Scraping Ohio Child Care Service Data
For my University of Cincinnati senior design project, my team and I are designing a system for Cincinnati parents to easily find child care services that are convenient to bus routes. To do this, we needed access to all of the child care services in Cincinnati. Fortunately, the state of Ohio has a central database of licensed child care services throughout Ohio. The database is maintained by the Ohio Department of Jobs and Family Services (ODJFS). Unfortunately, the database is only accessible via an HTML form… no simple web service. Why am I not surprised?
Well, any HTML form can be looked as a machine-readable web API… reading the form response is just a little bit trickier than parsing and XML or JSON document ;). Screen scraping to the rescue!
This project was inspired by the most-excellent Open Data Cincy initiative, aiming to make more of Cincinnati’s data available to developers in machine-readable formats.
I wrote a screen scraping application that parses the child care information web pages (for example, Three C’s Nursery School) for all the useful information and stores that data in a SQL Server database. For my senior design project, we also needed the latitude and longitude of each child care service. I used MapQuest’s geocoding API to map child care service addresses to latitude and longitude pairs.

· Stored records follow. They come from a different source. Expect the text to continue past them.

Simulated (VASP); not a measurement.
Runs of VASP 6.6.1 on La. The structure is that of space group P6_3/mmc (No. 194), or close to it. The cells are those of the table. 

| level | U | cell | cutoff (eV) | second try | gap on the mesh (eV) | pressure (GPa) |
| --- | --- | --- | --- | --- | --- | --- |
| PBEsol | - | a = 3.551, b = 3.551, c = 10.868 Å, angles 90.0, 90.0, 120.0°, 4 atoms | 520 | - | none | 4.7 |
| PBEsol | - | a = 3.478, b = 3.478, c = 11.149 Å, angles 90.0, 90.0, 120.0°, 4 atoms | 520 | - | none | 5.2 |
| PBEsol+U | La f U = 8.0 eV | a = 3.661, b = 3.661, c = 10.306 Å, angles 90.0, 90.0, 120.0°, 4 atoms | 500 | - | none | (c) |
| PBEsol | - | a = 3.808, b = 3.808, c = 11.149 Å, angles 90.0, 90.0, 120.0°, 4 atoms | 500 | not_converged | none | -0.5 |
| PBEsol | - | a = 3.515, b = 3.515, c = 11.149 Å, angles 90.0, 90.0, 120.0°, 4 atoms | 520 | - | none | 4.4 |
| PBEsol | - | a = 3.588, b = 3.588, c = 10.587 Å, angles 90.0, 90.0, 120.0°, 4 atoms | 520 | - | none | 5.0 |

The screen scraper itself is written in C# and uses CsQuery to parse the HTML documents. The tool is designed to be run as a daemon, which will periodically check each child care service’s information for changes and store the data in the database. The daemon can also be configured to geocode the child care services that have addresses.
The project is called “OdjfsScraper”. All of the code is available on GitHub under the MIT license.